The Journey to Goddesses

Goddesses: Mysteries of the Feminine Divine by Joseph CampbellIt may surprise you to know that Joseph Campbell (1904–1987) has come out with a new book: Goddesses — Mysteries of the Feminine Divine. The story of how this book came to be is a testament both to the enduring power of the late American scholar’s work and of the power of the subject itself.

In 1980, Campbell and his editor, Robert Walter, were in the process of creating Campbell’s magnum opus: The Historical Atlas of World Mythology (a work Campbell sadly never completed). The book would be published by a new company that they were setting up for the purpose; Alfred van der Marck, the publisher with whom they were working, pointed out that you couldn’t have a publishing company with just one book, and so Campbell and Walter sat down and drew up a list of books that they felt should be part of this new venture.

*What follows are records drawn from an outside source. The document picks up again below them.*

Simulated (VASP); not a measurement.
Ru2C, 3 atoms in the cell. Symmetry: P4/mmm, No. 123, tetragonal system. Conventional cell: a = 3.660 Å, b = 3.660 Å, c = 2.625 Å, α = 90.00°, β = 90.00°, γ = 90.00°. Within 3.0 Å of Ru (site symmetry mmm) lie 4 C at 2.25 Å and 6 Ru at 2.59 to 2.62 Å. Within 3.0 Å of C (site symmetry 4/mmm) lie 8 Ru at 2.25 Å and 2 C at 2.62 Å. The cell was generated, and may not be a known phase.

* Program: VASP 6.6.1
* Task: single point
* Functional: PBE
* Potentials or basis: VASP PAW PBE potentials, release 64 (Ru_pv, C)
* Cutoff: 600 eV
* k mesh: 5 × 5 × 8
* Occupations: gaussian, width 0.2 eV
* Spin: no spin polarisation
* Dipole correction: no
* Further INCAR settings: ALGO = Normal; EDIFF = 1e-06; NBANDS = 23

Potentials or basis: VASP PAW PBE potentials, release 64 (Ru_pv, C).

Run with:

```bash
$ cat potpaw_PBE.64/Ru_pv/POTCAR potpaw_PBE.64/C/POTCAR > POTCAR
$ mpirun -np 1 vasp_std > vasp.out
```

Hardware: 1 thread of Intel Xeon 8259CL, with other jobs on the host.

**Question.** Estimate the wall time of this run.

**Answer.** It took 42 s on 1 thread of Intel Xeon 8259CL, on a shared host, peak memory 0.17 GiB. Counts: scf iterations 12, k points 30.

The first book on the list was a book on a subject that Campbell’s friend and colleague Marija Gimbutas had brought to the academic fore: the study of the feminine divine in all of its historical and cultural forms.

Robert Walter
Robert Walter

When Campbell died, Walter made that list the founding document for the keystone project of the fledgling Joseph Campbell Foundation: The Collected Works of Joseph Campbell. Drawing on Campbell’s lectures and uncollected and unpublished writing, the Collected Works has endeavored to keep Campbell’s work very much alive.

In 1990, just after JCF’s creation, Walter hired a former student of Campbell’s to collect the mythologist’s work on the Goddess, but the piece that she submitted was too fragmented to publish, and so the project was shelved in favor of more pressing concerns. In 1997, he hired another scholar; this time, the work was much more coherent, but less than half of it was actually written by Campbell. The project languished once more.

When I took over the publications program of the foundation in 1999, that checkered history was clear in the files. But I couldn’t help but be excited about the prospect of a new book by Campbell on the subject of Goddess mythology. Not only was it a topic noticeably absent from Campbell’s then-published work, but Campbell was being criticized (unjustly, it seemed to me) for having neglected the feminine aspects of myth. Every time I broached the subject, however, Bob Walter would groan, would point out that we had plenty of other projects to work on, and would, if pressed, say that we needed to find the right editor for the job.

Dr. Safron Rossi
Dr. Safron Rossi

Fast forward to 2010. With Bob, and JCF community-maven Stephen Gerringer, I went to Santa Barbara to deliver a large cache of material into OPUS Archives‘ Joseph Campbell Collection. There I met the OPUS staff, including Safron Rossi, who had just completed her doctorate in mythology and begun working there as an archivist. Safron was and is a serious, passionate scholar, whose main focus of study had been, in fact, the feminine divine. Bob, Stephen, and I had a wonderful time getting to know the OPUS staff, and we were all deeply impressed by Safron.

The following year, at JCF’s annual Esalen Mythological Toolbox seminar (a workshop that continues a tradition begun by Campbell, who would celebrate his birthday every year by teaching at the beautiful retreat on the Central California coast), Bob approached Safron about taking on the moribund Goddess project. He encouraged her not to look at the two previous drafts, but to go to the source material (which she, as the archivist for the Campbell Collection, knew better than anyone), and to see if she could find the material for a book there.

Working around her duties at OPUS — she was serving at the time as the organization’s acting executive director — Safron spent a year ascertaining that, yes, Campbell had provided the structure and the material for a book; she then spent most of 2012 assembling that mass of raw material into a coherent narrative. I helped her polish the text and find images. We worked with New World Library to transform what had been a mass of lecture transcripts and notes into a beautiful new book, which New World Library released just this past November.

From that first conversation between Campbell and Bob Walter, more than a third of a century had passed. I believe the end result, however, was worth the wait.